There’s no other way. In order for Europe to hold together as a monetary union it must be able to issue a currency region-wide bond. That’s according to Christopher Sims, Nobel-prize winning economist and Princeton University professor, speaking on a panel at the IMF over the weekend:

My view is that the only way to preserve the usual manner of operation of monetary policy in Europe, and the usual operation of financial institutions is to deliver on the Eurobond, and not after years but soon. A Eurobond that could be used as the main instrument of monetary policy in Europe would go a long way to stabilizing the financial system.

This explains why Europe is in trouble while other industrialized nations that also face high debt levels are not seeing anywhere near the same market pressures, Sims said:

There is a very important distinction between inflation risk and default risk. There is a kind of a default premium. An entity that issues debt that only promises to pay paper that it can print for free, is free of any risk that the entity will be unable to deliver on the contract terms. It’s one thing for markets to worry about unpredictable inflation reducing the value of a bond. Another thing is for the markets to be uncertain whether at the next rollover this issue of debt is going to not be fully paid or whether there might be a general haircut on debt.
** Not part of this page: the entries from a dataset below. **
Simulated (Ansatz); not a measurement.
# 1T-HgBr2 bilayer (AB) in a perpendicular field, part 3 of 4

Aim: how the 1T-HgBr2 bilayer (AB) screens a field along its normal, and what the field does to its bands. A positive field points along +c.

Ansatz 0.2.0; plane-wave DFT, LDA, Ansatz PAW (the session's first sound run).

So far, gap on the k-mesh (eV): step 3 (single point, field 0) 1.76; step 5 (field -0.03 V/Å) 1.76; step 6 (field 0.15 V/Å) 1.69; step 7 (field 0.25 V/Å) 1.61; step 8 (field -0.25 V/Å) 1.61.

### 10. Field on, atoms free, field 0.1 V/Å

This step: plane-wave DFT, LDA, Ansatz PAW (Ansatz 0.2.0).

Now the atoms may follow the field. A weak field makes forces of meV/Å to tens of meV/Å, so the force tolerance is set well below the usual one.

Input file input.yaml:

The risks to holders of debt of an unspecified form of default is much more disruptive than the risk of losing some of the value of the debt through unpredictable inflation. And I think that’s why even though on fundamentals the UK and the U.S. and Japan look like they’re in as much trouble as European countries, nonetheless those countries can print what they promised to pay. So there’s no short-term risk of a sudden, unpredictable allocation of losses across different bondholders.